Thursday, January 28, 2010

Monster

Today has been a return to D. That is the abbreviated name of my personal monster.

Like every evening the trains are busy. But tonight my carriage is almost empty.

The skinny aboriginal stares at me. I'm not a pretty sight. My face anyway. It's apparently attractive but I have a permanent snarl and I'm constantly told my eyes are frighteningly cold.

Place that on top of a tall, asian slender body and it's not a surprise I get my fair share of attention.
I also don't look very asian. I have distinctive high cheek bones, large round eyes, coloured light brown/caramel hair and as aforementioned I'm quite tall (for an asian) and thin.

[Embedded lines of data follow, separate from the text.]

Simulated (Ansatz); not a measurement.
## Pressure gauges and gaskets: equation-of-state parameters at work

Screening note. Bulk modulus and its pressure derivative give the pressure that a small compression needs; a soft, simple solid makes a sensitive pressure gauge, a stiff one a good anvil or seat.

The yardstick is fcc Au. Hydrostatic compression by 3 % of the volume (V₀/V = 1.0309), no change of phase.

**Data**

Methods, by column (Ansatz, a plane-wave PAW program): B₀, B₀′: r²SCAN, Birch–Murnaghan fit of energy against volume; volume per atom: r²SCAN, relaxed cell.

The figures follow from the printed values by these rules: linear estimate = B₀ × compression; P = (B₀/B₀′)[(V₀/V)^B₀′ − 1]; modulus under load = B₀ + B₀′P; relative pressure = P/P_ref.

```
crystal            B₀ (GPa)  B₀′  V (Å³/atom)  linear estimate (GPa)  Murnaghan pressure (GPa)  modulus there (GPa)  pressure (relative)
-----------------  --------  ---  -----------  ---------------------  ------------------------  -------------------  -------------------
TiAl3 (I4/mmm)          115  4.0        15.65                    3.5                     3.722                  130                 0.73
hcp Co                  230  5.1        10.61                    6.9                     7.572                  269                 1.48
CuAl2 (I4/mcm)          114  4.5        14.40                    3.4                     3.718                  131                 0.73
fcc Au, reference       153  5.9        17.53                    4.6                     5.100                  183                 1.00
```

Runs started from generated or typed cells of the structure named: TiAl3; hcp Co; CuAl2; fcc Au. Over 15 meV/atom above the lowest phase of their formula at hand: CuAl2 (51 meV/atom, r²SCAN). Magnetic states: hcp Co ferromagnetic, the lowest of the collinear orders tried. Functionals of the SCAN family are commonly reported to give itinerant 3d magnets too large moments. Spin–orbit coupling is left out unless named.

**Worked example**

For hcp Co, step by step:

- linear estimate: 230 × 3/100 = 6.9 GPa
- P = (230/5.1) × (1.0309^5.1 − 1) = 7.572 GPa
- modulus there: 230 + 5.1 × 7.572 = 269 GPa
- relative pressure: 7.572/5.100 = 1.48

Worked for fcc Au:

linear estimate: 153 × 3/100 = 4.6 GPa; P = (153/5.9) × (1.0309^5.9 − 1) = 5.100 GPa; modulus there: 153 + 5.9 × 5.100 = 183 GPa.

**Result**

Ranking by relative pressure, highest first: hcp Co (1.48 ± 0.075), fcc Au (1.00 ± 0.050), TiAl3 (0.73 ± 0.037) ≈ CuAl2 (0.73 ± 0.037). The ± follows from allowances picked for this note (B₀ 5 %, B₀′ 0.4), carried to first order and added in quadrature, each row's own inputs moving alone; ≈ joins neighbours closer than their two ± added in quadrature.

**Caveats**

I stare at him and silenty snicker at his body odour, his obvious lack of life focus, a laziness that enemates from his slumped figure.
He uncrossed his arms and gets up beside me when the train draws to the stop.

His large nostrils flare and he looks me up and down. As he's about to step out he turns away from me and I silently reach my right arm around his face and quickly pull my blade across his brown neck.

I wait till the whistle blows then push his slumping body onto the dark platform.

I'm grinning at his ashen face staring back at me as the train pulls away.
Good. I feel so much better.

Today has been very stressful.
Lack of food gets me quite snappy.
It upsets an inbalance and I get very pissed off.

Normally I'm calm, collected and (allegedly) frustratingly unfriendly. I'm not antisocial, I just despise participating in mindless chit chat during office hours.

Yesterday I had enough. I emailed my friend - L - re the new job to get to the bottom of it all. He'll check with his colleague as the latter is away this wk.

There is a strong list of things I really hate:

* Messiness, dirtiness, germs
* Laziness
* Tardiness
* Lack of ambition/goals
* Lack of keeping to promises
* Waiting

I also hate mosquitoes & mangoes.

I've again recently been staying away from sex. I think it's smelly, messy and emotions are bound to rear it's ugly head.

Don't get me wrong, I'm not frigid.
I have a history of promiscuity and if I was a man I would literally be walking around with a hard on more then a few times a day.

I also mastabate at least once a day and have in most relationships exhausted my partner with an insatiable sexual appetite.

But I find it imperative to control sex. Not for being a snob and to reject men just because I can, but purely so I can control myself. I'm an emotional bitch sometimes.

Nevertheless I find most men appallingly immature, disgusting (in manner), and more interested in seeing who has the upper hand.

The last issue is all about them not replying to texts, waiting a week to call, trying not to appear too eager, not having initative, blah blah blah...

I simply don't have the time. If I'm interested I make an effort. I return all calls and messages, I don't even wait for you to ask me out, I WILL call you.
But if you are a lazy shit and think I'll be still avail after two weeks without you even bothering to ask to meet for a drink, get fucked.
I'm sorry but the world doesn't wait for maybes or laziness. I sure as hell don't.

So yes...next week should clear things up for me.

I had this racy thought yesterday as I was mastubating of getting fucked from behind by L on his desk or forcing him to fuck me missionary reminiscent of Demi Moore & Michael Douglas in Disclosure.

I'm very tempted to set off the fire alarm and lock our stupid assistant in the building tomorrow. I'm going to bed imagining her jumping to her death out the window. I'll watch from a car fucking a client whilst I choke him with a stocking.

My monster and I are very hungry today.